Did I miss the transition period? Dave says today that he trusts Google. My first reaction was puzzlement. After all, for all of the FUD he spews, it seems odd for him to now talk about how much he trusts them.
No worries, though, this was another FUD piece talking in the abstract about Feedburner “breaking” feeds. Let’s call a spade a spade here. What he’s really talking about, again, is Feedburner starting to output ATOM feeds instead of RSS. He writes:
Even though I don’t choose to use Feedburner, because I subscribe to the feeds of people who do, I am
effected when they change the format of their feeds. When Google does this they inevitably break products
that compete with theirs, the most obvious being Google Reader, but there are also server-side products that
compete with Google’s that depend on being able to read RSS feeds.
There is exactly one feed reader of which I am aware that does not support ATOM. I bet you can guess which one that is: the one Dave wrote himself and absolutely refuses to add ATOM support to. Every other major (and probably minor) feed reader handles both RSS and ATOM perfectly well.
This, as I’ve written before, is the problem. Feedburner could eliminate RSS feeds and nobody but Dave would notice.
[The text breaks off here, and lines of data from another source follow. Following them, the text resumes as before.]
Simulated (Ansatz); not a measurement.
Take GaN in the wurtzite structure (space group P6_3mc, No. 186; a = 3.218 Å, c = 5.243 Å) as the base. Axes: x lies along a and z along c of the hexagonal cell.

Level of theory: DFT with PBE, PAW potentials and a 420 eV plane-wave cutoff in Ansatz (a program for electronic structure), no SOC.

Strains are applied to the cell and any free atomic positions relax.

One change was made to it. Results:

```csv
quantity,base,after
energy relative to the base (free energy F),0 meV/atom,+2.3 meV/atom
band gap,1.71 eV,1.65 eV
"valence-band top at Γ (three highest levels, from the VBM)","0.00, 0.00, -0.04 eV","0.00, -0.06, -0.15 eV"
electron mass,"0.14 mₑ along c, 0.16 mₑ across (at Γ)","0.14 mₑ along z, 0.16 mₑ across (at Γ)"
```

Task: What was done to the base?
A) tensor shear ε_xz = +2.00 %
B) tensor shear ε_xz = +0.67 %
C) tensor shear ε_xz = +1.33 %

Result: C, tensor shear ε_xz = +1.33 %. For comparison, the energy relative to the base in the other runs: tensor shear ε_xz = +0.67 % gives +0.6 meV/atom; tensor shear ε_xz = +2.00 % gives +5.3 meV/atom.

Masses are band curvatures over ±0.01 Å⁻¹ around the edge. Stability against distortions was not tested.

Now, amazingly, it seems as if Google may be doing this. I’ve seen it myself, files that mysteriously change
format and break apps and users, and I’ve heard about it from a couple of developers. No one has said
anything publicly, that I know of.
Small correction: this doesn’t “break apps”, applications that don’t support ATOM are already broken. Further, I’m not sure what it means to break a user (a phrase Dave uses twice), but he doesn’t spare the hyperbole and FUD:
Will someday I look in my spreadsheet files and find that Google has changed the numbers? Or will emails
from execs at Yahoo contain racial slurs or outright lies? See how much damage Google can do because
we trust them?
That’s right, Dave. Choosing not to support an inferior (and waning) file format is exactly the same as violating privacy agreements and maliciously destroying user data. Exactly the same.